The underlying maths has many other applications of course.
For example, suppose you're told that a facial recognition system has a 99% accuracy rate when comparing 2 head shots to decide whether those 2 head shots are the same person or not. We'll assume for simplicity that we have an equal rate of false positives (falsely saying it is the same person) and false negatives (falsely saying it is not the same person).
This sounds pretty good, and if you were to use it to ensure only the employees of a small company could enter its premises it would probably work well enough, at least if some allowance is made for the occasional mis-identification.
Now, we know that there's a 99/100 chance of correctly recording if 2 head shots are of the same person. But imagine using this to scan headshots taken (via CCTV) of members of the public as they walk down the streets of a busy city to check them against headshots of wanted criminals. Now the odds of getting things wrong become pertinent to your freedom to walk the streets unaccosted by the police.

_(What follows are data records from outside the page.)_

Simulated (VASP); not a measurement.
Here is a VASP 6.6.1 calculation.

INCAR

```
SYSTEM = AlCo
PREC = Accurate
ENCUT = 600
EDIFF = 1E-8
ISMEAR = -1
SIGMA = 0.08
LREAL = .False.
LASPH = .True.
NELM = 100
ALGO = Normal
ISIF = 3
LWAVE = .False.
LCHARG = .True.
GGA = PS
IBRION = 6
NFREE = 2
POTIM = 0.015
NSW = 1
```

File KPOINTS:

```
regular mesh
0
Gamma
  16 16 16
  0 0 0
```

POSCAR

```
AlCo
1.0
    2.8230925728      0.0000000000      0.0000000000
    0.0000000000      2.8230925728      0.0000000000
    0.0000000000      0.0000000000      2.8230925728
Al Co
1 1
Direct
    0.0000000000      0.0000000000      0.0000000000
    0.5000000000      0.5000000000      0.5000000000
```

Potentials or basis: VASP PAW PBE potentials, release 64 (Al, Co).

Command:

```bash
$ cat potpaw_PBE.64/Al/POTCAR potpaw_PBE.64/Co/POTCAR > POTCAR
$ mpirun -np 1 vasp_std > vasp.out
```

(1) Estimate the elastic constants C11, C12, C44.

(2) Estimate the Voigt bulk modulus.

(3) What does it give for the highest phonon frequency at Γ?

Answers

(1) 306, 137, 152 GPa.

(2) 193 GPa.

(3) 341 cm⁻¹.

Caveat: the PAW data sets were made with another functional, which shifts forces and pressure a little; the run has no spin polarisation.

How many comparisons would you need to do before the probability drops below 50%? The answer is 69. If you compare hundreds or thousands of people against the mugshots of wanted criminals you'll end up accusing lots of random civilians of being criminals and may well miss some of the wanted criminals along the way.
But suppose we raise the accuracy to 99.9%? The point at which the probability drops below 50% is 693. At 99.99% accuracy, the figure for dropping below 50% accuracy is 6,934. This application of facial recognition is going to need a very high accuracy to avoid lots of innocent people being flagged incorrectly as wanted criminals.
Now maybe there are ways around this by e.g. treating the initial match as a trigger for a deeper check of the person's identity to finally settle whether they're really the wanted criminal or not, but I'm sceptical of this kind of use of facial recognition because the maths indicate that an impressive level of pairwise-accuracy can nevertheless yield lots of error in such settings.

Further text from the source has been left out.